A tree is cut with a 45 degree wedge to the center of the tree. The height from the base of the wedge to the top of the tree is 50 feet. The weight of the wood from the base of the wedge to the top of the tree is 500kg. Assuming there is no resistance when the tree starts falling, how long will it take the tip of the tree to hit the ground?

Homework Equations

I have no idea haha. I do know it will be accelerating.

The Attempt at a Solution

I know how to do a free falling problem, but the tree tipping over an angle aspect has baffled me.

Thanks for any help guys!

 

[gneill]

I suspect that the problem is indeterminate, as the tree begins in an unstable equilibrium (vertical, balanced on a line).

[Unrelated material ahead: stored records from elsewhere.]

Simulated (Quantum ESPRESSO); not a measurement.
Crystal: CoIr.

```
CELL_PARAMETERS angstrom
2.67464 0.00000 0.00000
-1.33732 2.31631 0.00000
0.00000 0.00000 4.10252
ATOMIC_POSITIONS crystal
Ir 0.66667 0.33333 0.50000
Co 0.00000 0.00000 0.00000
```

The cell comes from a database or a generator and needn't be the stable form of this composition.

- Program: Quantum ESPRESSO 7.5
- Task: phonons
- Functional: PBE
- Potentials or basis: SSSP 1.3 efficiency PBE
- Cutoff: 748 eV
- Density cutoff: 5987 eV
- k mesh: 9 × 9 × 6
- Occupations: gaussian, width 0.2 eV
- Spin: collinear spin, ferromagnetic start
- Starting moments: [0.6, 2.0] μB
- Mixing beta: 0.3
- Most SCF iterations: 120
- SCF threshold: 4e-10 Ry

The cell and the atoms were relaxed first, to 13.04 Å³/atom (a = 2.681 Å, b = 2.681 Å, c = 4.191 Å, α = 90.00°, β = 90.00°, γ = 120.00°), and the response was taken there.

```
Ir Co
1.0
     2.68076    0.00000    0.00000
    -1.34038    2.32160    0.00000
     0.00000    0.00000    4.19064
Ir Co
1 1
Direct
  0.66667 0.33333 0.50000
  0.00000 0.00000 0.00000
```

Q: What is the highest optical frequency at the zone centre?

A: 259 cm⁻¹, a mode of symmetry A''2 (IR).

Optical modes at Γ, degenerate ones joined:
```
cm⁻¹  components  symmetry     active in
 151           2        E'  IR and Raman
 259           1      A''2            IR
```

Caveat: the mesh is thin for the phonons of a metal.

You would have to specify how it is set in motion (initial impulse, initial velocity, initial displacement, or something like that). Then you could develop a differential equation for the motion based upon the rotational energy and potential energy.

On the other hand, solving your problem for the final velocity of the tree tip when it hits the ground, assuming that the tree begins to fall with a negligible shove, is quite straightforward.

 

[mcovalt]

Thanks for the response!

How about instead of the tree falling with a negligible shove, it's initial "shove" is the force of gravity? Half of the gravitational force of the tree is being supported by the ground whereas the second half of the gravitational force is not being supported by the ground as it has a 45 degree angle wedge cut out underneath it.

Would I apply the gravitational force of 2500N using F=ma to find the acceleration of the net mass (500 kg)?

With that acceleration I could calculate the time it took to travel a quarter of a 50 foot radius circle?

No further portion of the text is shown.